Tuesday, December 27, 2022

Caramel Crunch-Chocolate Chunklet Cookies by Dorie Greenspan

Caramel Crunch-Chocolate Chunklet Cookies - made December 20, 2022 from Baking with Dorie by Dorie Greenspan
2 sticks (8 ounces) unsalted butter, cut into chunks
1/2 cup (100 grams) granulated sugar
1/2 cup (60 grams) confectioners' sugar
1/2 teaspoon fine sea salt
1 teaspoon pure vanilla extract
2 cups (272 grams) all-purpose flour
3 ounces dark or milk chocolate, chopped into small chunks (I recommend mini chocolate chips)
1/2 cup (60 grams) walnuts, coarsely chopped, toasted, optional (substitute more chocolate chunks if not using)
  1. In the bowl of a stand mixer fitted with the paddle attachment, beat together butter, granulated sugar, confectioners' sugar and salt until light and creamy, 1-2 minutes. Beat in vanilla.

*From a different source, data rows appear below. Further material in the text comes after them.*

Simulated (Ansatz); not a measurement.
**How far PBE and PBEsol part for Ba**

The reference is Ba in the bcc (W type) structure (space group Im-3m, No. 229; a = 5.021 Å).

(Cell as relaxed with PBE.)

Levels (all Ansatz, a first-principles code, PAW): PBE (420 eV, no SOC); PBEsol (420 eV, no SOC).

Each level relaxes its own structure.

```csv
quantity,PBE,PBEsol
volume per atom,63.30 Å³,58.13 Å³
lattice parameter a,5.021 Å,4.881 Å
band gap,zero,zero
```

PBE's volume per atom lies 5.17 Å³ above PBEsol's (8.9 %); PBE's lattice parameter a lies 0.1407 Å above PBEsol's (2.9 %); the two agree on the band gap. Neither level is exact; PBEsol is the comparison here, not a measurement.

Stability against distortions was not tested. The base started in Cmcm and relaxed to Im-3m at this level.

  2. On low speed, mix in flour, beating until just combined. Add in chocolate and nuts, if using.
  3. Turn dough onto clean workspace and knead to bring it together. Divide dough in half and roll into 6-inch logs, slightly less than 2 inches in diameter. Wrap both logs and refrigerate for at least two hours.
  4. When ready to bake, preheat oven to 350 degrees F and butter two 12-cavity muffin tins. Cut each log into 1/2-inch thick rounds and place each round in a muffin cavity. Bake 20-22 minutes or until tops are golden brown at the edges and tops are softly set. Let cool for 3 minutes then remove gently with small spatula.
I thought these would be like caramelized brown-sugar chocolate chip cookies but they were more like chocolate chip shortbread. Really good chocolate chip shortbread. I advise doing as Dorie Greenspan suggests and baking these in muffin tins. That's what allows for the browning and caramelization of the cookies and gives them flavor and a little crunch.
For once, I don't advocate underbaking. The above shows what the bottom of the cookie should look like. It won't really spread in the muffin cavity but the darker muffin tin browned the bottoms of the cookies nicely. If you don't bake them long enough, you will only get a pale, anemic version of the cookie. It tastes better when it's baked to the golden brown color on the bottoms.
I omitted the nuts in this (of course) but increased the amount of mini chocolate chips. The dough was firm enough that I only chilled it in the refrigerator and didn't freeze it. That made slicing easier before baking. I really liked these and they look dainty and pretty. Cut them thickly as they're not meant to be thin snappy cookies but, when properly browned on the bottom, you'll still get a nice crunch but also some chewiness.